These are the key concepts you need to understand to accurately answer the question.

Comparative Advantage
Comparative advantage is a fundamental concept in international trade. It refers to a country's ability to produce certain goods at a lower opportunity cost than other countries.

In the scenario described, the country has a comparative advantage in labor-intensive industries due to its abundance of low-skilled labor. When a country transitions from autarky to free trade, it tends to export goods that reflect its comparative advantages—here, labor-intensive products.

This happens because it is more efficient for the country to focus on producing goods that make the best use of its resources. With free trade, the country can then import other goods that require more capital from countries where capital is more abundant and thus cheaper to use.
Labor-Intensive Industries
Labor-intensive industries are those that require a large amount of labor input compared to capital. Examples include agriculture, textiles, and certain manufacturing sectors.

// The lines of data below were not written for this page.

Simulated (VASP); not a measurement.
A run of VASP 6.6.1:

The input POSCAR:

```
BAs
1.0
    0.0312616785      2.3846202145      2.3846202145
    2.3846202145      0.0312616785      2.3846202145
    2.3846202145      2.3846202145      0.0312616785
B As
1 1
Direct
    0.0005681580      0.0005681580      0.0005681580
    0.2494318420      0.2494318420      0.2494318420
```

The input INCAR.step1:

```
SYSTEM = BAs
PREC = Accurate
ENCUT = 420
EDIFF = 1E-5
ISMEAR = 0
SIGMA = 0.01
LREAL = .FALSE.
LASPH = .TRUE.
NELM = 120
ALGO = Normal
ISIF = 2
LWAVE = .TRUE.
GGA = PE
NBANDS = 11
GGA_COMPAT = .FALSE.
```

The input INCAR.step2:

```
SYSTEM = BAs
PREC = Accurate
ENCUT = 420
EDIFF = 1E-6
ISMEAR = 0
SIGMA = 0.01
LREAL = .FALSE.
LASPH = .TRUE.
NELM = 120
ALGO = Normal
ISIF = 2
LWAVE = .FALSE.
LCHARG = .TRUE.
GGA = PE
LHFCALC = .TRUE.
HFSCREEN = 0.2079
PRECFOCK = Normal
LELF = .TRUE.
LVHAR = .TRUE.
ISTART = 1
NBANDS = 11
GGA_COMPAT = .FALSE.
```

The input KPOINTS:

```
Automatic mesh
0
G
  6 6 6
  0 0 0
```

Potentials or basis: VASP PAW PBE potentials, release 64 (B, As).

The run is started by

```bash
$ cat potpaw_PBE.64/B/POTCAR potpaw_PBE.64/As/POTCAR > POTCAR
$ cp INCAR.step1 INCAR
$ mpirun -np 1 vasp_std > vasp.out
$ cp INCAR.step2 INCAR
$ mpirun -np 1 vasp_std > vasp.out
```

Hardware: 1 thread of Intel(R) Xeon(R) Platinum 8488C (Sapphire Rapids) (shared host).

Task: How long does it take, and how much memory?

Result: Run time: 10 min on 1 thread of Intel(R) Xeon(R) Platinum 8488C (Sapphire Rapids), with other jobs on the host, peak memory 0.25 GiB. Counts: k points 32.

In a labor-intensive economy, the workforce plays a crucial role, as these industries depend heavily on human labor rather than machinery or technology.

With free trade, labor-intensive industries in the country benefit because they can now access larger markets.
  • This increases demand for labor, as the country exports more labor-intensive goods.
  • Local workers, therefore, experience increased employment opportunities and potentially higher wages.
Since labor is a significant component of the production costs in these industries, changes in international demand directly impact the local labor market dynamics.
Income Disparity
Income disparity refers to the difference in earnings between various groups within an economy, such as between workers and owners of capital. Although it might seem intuitive that free trade could widen this gap, the actual effect depends on the specific economic context.

In the described scenario, opening up to free trade potentially leads to higher wages for workers in labor-intensive industries because of increased demand for their output.
  • This increase in labor wages can reduce income disparity between workers and the owners of capital.
  • Even if returns on capital do not rise significantly, the relative improvement in wages narrows the income gap.
As a result, free trade in this case could well support more equitable income distribution by boosting earnings in sectors where low-skilled labor is prominent.